Six of the best Ballon d’Or runners-up to never win the award
Only a select few achieve the ultimate feat of becoming the best player in the world by winning the Ballon d’Or.
There have been over 40 winners since the Ballon d’Or’s original inception in 1956, when it was known as the European Footballer of the Year award.
But we’ve taken a look at six virtuosos who came up just short of claiming the prize.
Perhaps the most pleasing player to watch on this list, the scorer of one of the Premier League’s greatest goals was nominated twice for the Ballon d’Or, a decade before that moment of magic against Newcastle.
His proficiency in front of goal for Ajax earned global recognition in 1992 as he finished behind Barcelona striker Hristo Stoichkov and three-time winner Marco van Basten.
But Bergkamp came closest to earning the right to call himself the world’s best player a year later when he finished runner up to the mastery of Juventus’ Roberto Baggio.
Millennials who know Beckham for for his elite celebrity status may not appreciate how good he actually was in his prime.
He overcame the adversity of being the hated man in England for his kick out at Diego Simeone at France 98 to have the best season of his career in 1998-99.
Beckham’s role in Manchester United’s historic Treble in 1999 under Sir Alex Ferguson was paramount.
Whether it be his two corners in the build-up to United’s famous comeback in the European Cup final, or the trademark finish against Tottenham on the final day to help secure the Premier League title, Beckham produced a plethora of iconic moments etched into the club’s history.
Unfortunately for the former Three Lions captain, he was just pipped in 1999 by Barcelona’s Brazilian wonder Rivaldo.
Raul won pretty much everything there was to win in the game – but the Ballon d’Or eluded him.
Real Madrid needed a special player to replace the great Emilio Butragueno, but in Raul they discovered one of the best Spanish strikers of all time.
But his 24 goals to fire Real Madrid to the title were not quite enough to earn him the Ballon d’Or in 2001, when he was beaten by the last British player to win the award in Michael Owen.
His record of 71 goals keeps him third in the list of the Champions League’s highest scorers, behind the two freaks of nature in Lionel Messi and Cristiano Ronaldo who share nearly 250 between them.
Standing at just 5ft 6, Carlos is responsible for revolutionising what it means to be a full-back in the modern era.
Carlos played his part in the brilliant Brazil squad claiming their fifth World Cup in South Korea in 2002.
He earned his nomination as a finalist in the same year alongside fellow Galactico Ronaldo. Predictably, the man who scored eight goals in the World Cup came out on top.
Ronaldo was the most destructive forward of his generation, and not even a player of Carlos’ genius could have begrudged his compatriot of beating him to the Ballon d’Or prize.

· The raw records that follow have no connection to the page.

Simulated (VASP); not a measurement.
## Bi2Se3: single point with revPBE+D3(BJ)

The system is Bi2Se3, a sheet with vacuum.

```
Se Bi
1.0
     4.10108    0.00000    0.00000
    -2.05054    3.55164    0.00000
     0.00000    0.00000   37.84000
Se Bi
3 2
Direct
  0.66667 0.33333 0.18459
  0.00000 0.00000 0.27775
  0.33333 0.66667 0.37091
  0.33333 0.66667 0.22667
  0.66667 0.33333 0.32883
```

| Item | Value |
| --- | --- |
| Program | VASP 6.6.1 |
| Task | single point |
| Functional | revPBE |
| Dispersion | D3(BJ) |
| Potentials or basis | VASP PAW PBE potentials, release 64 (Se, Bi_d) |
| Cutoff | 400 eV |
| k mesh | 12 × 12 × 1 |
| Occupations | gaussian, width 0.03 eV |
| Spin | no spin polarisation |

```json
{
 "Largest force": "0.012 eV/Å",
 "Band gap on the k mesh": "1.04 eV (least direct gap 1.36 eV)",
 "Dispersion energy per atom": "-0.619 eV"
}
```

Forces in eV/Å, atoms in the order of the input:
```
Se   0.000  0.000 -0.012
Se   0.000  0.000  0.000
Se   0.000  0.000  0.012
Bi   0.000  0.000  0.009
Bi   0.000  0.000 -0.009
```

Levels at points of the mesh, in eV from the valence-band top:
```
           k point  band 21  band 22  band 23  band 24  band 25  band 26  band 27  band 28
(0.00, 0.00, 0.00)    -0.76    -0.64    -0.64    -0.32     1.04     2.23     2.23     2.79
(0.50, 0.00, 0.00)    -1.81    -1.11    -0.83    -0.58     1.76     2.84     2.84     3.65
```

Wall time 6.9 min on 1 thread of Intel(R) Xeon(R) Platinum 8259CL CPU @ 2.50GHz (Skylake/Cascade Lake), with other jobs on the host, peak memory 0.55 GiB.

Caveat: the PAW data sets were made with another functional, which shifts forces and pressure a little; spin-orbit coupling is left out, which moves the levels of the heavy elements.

Goalkeepers are seldom shortlisted for the most prized individual award, regardless of whether they have enjoyed a stellar season. But Buffon was a rare exception.
In the midst a trophy-laden, record-shattering career, his Ballon d’Or nomination came after inspiring Italy to World Cup glory with a series of outstanding performances in the summer of 2006.
Appropriately, Buffon missed out on the prize to his team-mate and Italy captain Fabio Cannavaro, the only defender to have won the Ballon d’Or this century.
Bayern Munich’s ‘Wall’ Manuel Neuer made the top three as Germany lifted the World Cup eight years later but predictably couldn’t mount Messi and Ronaldo’s pedestal.
In fact, the only goalkeeper to ever win the award remains Soviet hero Lev Yashin.
In an era monopolised by arguably the best two players to have ever lived, there was room as runner-up for the Spanish maestro.
Remarkably, 2010 was the year three players not just from the same club, but from the same academy, were finalists for the award.
Barcelona’s star trio of Lionel Messi, Xavi and Iniesta were all products of La Masia and helped build the spine of the greatest club side arguably ever.
It was Iniesta’s winning World Cup final goal against the Netherlands which made him an obvious contender, but his brilliance that year could not just be defined by one moment.